Fourteen days later the husband gets embarrassed by the testimony of a servant; for the house maid has appeared in order to admit to the adultery that he had committed with her. “It’s all made up,” he cries excitingly jumping to his feet, “how can you say such a thing?”

 

JUDGE: Calm down, you must remain calm![15]

 

DEFENDANT: I can’t. Please, your honor, just look at her, I’m supposed to have slept with such a lanky woman?

 

JUDGE: Calm down!


The idea that aesthetic evidence establishes an alibi appeared to content Herr Mayer, who believes that only women are subject to morality laws; for shortly thereafter the following, amusing scene took place: a bonne takes the stand confirming that the husband committed adultery with a servant and reveals a pet name that this servant received from the husband. “Yea, when I was in a good mood,” objected the husband, “I gave ’em all those kinds of nicknames, even my wife. Don’t I have some nickname for you?”

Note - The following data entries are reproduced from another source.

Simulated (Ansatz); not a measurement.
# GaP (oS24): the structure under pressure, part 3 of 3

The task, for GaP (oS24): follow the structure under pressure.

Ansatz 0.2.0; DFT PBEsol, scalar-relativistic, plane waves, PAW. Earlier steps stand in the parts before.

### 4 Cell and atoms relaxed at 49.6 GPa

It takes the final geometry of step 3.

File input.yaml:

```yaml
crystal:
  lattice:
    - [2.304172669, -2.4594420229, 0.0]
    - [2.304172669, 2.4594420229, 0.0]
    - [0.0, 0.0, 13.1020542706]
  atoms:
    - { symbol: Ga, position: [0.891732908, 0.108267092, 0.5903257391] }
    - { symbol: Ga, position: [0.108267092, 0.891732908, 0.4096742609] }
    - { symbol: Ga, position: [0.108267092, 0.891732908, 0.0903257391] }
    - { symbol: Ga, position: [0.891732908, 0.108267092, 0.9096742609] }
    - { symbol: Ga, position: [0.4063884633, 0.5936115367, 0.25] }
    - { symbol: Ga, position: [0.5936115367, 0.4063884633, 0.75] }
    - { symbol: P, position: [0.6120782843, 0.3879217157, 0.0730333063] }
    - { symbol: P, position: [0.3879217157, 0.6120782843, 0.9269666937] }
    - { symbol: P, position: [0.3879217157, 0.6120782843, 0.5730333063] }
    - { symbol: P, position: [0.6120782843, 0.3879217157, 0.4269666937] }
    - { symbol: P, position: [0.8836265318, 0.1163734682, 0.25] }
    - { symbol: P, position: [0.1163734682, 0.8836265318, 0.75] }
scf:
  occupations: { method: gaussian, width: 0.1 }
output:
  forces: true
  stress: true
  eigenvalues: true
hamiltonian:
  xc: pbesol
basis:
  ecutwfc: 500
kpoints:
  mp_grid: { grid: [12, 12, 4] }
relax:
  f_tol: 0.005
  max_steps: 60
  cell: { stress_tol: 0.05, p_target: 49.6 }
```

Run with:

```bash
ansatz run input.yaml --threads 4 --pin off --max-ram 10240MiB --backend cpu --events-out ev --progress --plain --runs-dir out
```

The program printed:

W ITNESS : Yes, you’ve called me Dudli.


DEFENDANT: Just tell the truth, you were the most appetizing among all my servants, and you can nevertheless ——.


Here, plaintiff’s counsel let the right word slip: “Harem!”

 

JUDGE: Herr Doctor, I cannot stress enough that such statements are inadmissible!

 

DEFENDANT: (emboldened) Pfui!

 

COUNSEL: Now, now, calm down!

 

DEFENDANT: Pfui! Pfui!

 

JUDGE: (to the lawyer) The court censures you for your remark! ...

 

That a failing marriage failed, that barbaric treatment preceded the “breach of trust,” and that such breach should in principle be expedient for the motivation to seek a divorce—Herr Mayer may have known all this. Perhaps he also knew that he bestowed upon the wife the highest level of ethical acknowledgment with words he directed towards her husband, who had assaulted her lover: “With her confession, your wife wanted to save her lover’s life, even if at the price of her own disgrace.” Nevertheless, it was with amazing tenacity that Herr Mayer held fast to the sensational tone of great retribution, which was to turn the District Court of Wieden into the Last Judgment: “What were you thinking when your wife divulged her own disgrace?,” he asked the plaintiff and allowed him to utter the beautiful words: “I thought she was preparing herself for the last round.” It is with the horrors of the Last Judgment however—which, despite everything that actually did happen, did not befall the poor matron sinner “that night on Mondsee”—that Herr Mayer, the Last Judge, should now execute his office, telling her at the commencement of her examination: “After a long odyssey you are now standing before your judge. Stick to the truth!” I am quoting court reports, which § 19 has yet to contradict; it would still be possible that this sentence shall read a bit differently in the transcript prepared at the expense of the plaintiff and that, before a judge who never makes mistakes, a female defendant was standing who never partook in an odyssey ... But Herr Mayer also took the tone of voluntary humor. And that such was granted the broadest amount of elbow room is obvious from the continuous coming and going of maids, chamber servants, and inn owners all under oath and rushed in from Salzkammergut, not to testify to the guilt of the adulteress, but to confirm her confession before Herr Mayer.

 

JUDGE: Did he also make his wife get into the lake?”

 

COOK (stuttering): “Yes, he asked her whether she was ok with getting into the lake.”

 

JUDGE: But she wasn’t ok with that! (cheerfulness). (To the defendant) Did he in fact force you to cut your hair.

 

DEFENDANT: Yes, the entire pony tail. What I’m wearing here isn’t real hair.

 

JUDGE: It’s quite unfortunate for you to have lost such a precious thing, but I’m afraid that that is not the only precious thing you lost that night.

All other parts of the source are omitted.